Seven people stormed the U.S. Attorney’s Office in San Jose and occupied the building for an hour last week to protest President Donald Trump’s draconian immigration policies. Activists upped the ante as the protest went on. First, they staged a die-in, then they blocked the doors from the inside and finally from the outside.
San Jose police showed up in six squad cars in response to the demonstration of civil disobedience, but no one was arrested or cited.
Chants of “up, up with liberation, down, down with deportation” filled the streets of downtown for the Thursday afternoon protest as people gathered in front of the Robert F. Peckham Federal Building to denounce the separation of families at the border.
Upward of 2,000 immigrant children have been stripped away from their parents during their attempts to cross the border in hopes to seek asylum in the past month or so. Though Trump signed an executive order to end his harsh family separation policy, it was no help for the parents already taken from their kids.
The event last week—a warm-up for the Families Belong Together demonstrations that unfolded this past weekend—was organized by local community groups, including MAIZ San Jose, Serve the People San Jose, the Santa Clara County Wage Theft Coalition and the Justice for Josiah coalition.
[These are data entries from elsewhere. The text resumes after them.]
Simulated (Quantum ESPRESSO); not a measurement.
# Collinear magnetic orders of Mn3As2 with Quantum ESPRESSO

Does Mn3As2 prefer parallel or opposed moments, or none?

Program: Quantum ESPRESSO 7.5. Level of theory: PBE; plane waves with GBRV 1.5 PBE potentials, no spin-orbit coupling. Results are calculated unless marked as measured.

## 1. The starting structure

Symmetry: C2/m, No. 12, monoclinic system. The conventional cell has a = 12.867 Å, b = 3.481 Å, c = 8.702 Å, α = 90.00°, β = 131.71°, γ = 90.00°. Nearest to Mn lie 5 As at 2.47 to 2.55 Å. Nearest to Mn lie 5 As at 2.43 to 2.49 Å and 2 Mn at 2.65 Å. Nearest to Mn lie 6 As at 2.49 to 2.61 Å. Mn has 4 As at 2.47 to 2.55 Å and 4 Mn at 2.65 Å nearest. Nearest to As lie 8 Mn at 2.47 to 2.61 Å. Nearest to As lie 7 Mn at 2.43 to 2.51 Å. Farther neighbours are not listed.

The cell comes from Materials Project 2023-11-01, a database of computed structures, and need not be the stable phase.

But marchers stressed that the protest was led by women of color in solidarity for the families divided by U.S. immigration policies.
“Women are the glue to all families and what we want are for all families to be together,” Angelica Esquivel explained.
Many people marching in protest were either immigrants themselves, friends or families of immigrants or women who felt the connection of being separated from their families.
“I immigrated to this country when I was 6 years old and I was reunited with my parents who were already here looking for a better life,” Esquivel said. “Luckily, I was able to be reunited with them. But I think about, ‘What if I wasn’t?’ So I think this is deeply part of my history as well as part of my responsibility.”
The march began at the federal building, stopped at the Plaza de Cesar Chavez and ended at the U.S. Attorney’s Office on South Almaden Boulevard, where the civil disobedience prompted a response from local authorities.
Cars honked in solidarity with marchers, with some giving a thumbs up out their windows. Bystanders cheered along with the protesters, who amplified their voices through bullhorns and a chorus of chants.
At Plaza de Cesar Chavez, protestors stood out on platforms and spoke about what brought them to the demonstration that day. One protestor, San Jose resident Joel Rodriguez, wrote his thoughts in a spoken-word piece.
“You dehumanize my people, putting us in cages, keep treating my like a monster and now I am feeling dangerous,” Rodriguez shouted. “I want to stand up and say I’m going to make a change but how can I do that when I, myself, am locked in chains?”
The protest ended with attendees committing to continue speaking out against the national government for separating families trying to find a better life.
“I hope that this event shows the people of San Jose and the people of this country there are people who are not OK with what is happening at the border,” Rev. Sophie Callahan said. “There are many of us that can’t go down to the border ourselves but we want to stand up in our own communities and say that we disagree with the policies of our current administration and we want to stand for something better.”